Thursday, April 24, 2008

my real first post

Okay, so this was actually written prior to my post about boonie it is really the beginning of what the world has been waiting for...:)

April 24th, 2008

I need to have some business cards printed. Now, I don’t really have a business yet, per say, but I definitely have the makings of one in my head. I also have a name, TWO email addresses, and a cell phone number that is local to Saipan. When a man has this many mediums of communication, he needs it to be organized on a pocket sized card that he can hand to potential clients, friends, or people whom he wants to impress. Truthfully, I think parents should have to get their children business cards immediately after birth. Then, when admiring adults lean in and say silly things like, “Adrian, is that a boy or a girl’s name?”, and “How old are you little one” and “What’s that funny smell emanating from your diaper?”, the child will have been trained to whip out a card that answers all these questions and more. Because let’s face it, who’s got to answer these questions? That’s right, I for one am tired of having to answer questions directed at my children that a business card could answer with much more visually delightful designs.

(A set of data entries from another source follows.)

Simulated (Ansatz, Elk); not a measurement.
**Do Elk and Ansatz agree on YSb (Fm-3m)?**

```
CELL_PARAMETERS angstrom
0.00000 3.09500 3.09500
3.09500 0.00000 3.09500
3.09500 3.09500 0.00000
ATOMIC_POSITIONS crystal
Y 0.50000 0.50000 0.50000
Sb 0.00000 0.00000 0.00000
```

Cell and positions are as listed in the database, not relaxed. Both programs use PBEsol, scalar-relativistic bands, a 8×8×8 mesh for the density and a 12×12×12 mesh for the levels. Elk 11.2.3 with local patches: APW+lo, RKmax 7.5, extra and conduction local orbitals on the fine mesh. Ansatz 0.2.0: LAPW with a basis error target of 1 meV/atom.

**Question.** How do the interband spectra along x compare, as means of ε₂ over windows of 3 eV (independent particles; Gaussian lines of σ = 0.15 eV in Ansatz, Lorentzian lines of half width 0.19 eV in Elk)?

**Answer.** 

This all reminds that I actually have had business cards printed for myself before. And then, as instructed by my employer, I handed them out. I think this is a strangely widespread practice among the corporate world. I say strange, because it creates a lot of confusion. The usual result of my business card handing out (everybody in line at McDonald’s always got one from me), is that people call the number on the card, which in my case was an office number for an office that I was never at. So then another employee has to get involved and introduce themselves to this person, and take a message to pass on to me. I would receive the message, examine it, confirm that someone had called me, but that I did not recognize the name or number, and set it on my desk, where it would gradually add to the immovable mountain of papers that I referred to as my paperwork. I kept trying to explain to my boss that the business cards just weren’t working.

So we added my cell phone number to the card. Now, these same unrecognizable people who fished my cards out of the local weekly lunch drawing jar could call directly to me. And they would begin their conversations without any proper introduction.

Me: “Hello.”

Unknown Person: “Hey there Rio. This is Bill Jackson Heffferin. You were out at my house on December 16th, 2005 at 3:12 pm, but you didn’t meet me you met my great-uncle Jeffery and my mistress Cherry.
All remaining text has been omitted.